Concrete Design and Technology

This subject has the following teaching availabilities in 2016:

200 hours

Admission to the 746ST Master of Engineering Structures OR

For the purposes of considering request for Reasonable Adjustments under the Disability Standards for Education (Cwth 2005), and Student Support and Engagement Policy, academic requirements for this subject are articulated in the Subject Overview, Learning Outcomes, Assessment and Generic Skills sections of this entry.

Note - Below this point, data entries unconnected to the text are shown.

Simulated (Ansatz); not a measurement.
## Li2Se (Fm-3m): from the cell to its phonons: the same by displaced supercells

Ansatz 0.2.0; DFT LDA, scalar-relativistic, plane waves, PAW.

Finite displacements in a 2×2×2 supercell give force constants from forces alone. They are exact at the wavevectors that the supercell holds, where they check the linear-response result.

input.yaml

It is University policy to take all reasonable steps to minimise the impact of disability upon academic study, and reasonable adjustments will be made to enhance a student's participation in the University's programs. Students who feel their disability may impact on meeting the requirements of this subject are encouraged to discuss this matter with a Faculty Student Adviser and Student Equity and Disability Support: http://services.unimelb.edu.au/disability

AIMS

This subject introduces the students to advanced modelling techniques for concrete structures, and to the design and analysis of pre-stressed concrete structures with applications to both buildings and bridges. It builds on knowledge from CVEN90049 Structural Theory and Design 2, in particular the section on the fundamental behaviour of reinforced concrete structural elements when subjected to flexure, axial load and shear. Students will be introduced to strut-and-tie modelling which is used in the analysis and design of complex regions in concrete elements where simple flexural behaviour is disrupted, and also to deformation modelling for reinforced concrete elements which highlights the importance of ductility in these elements. This subject will also introduce advanced concrete technology with discussion of high strength concrete, deterioration mechanisms and the design for durable concrete structures. Students who complete this specialist subject are likely to find employment in design consultancy or concrete construction companies and work under the supervision of a senior engineer.

INDICATIVE CONTENT

Partially prestressed concrete beams: Properties of prestressing steel and types of prestressing systems; Sectional behaviour at service load level, equivalent load concept and load balancing; Creep and shrinkage in concrete; Estimation of prestress losses, deflection and amount of cracking; Indeterminate structures; Anchorages; Applications to building and bridge construction; Applications to precast concrete structures; Deformation modelling; Strut-and-tie modelling; High strength concrete; Design against physical and chemical attack of concrete structures.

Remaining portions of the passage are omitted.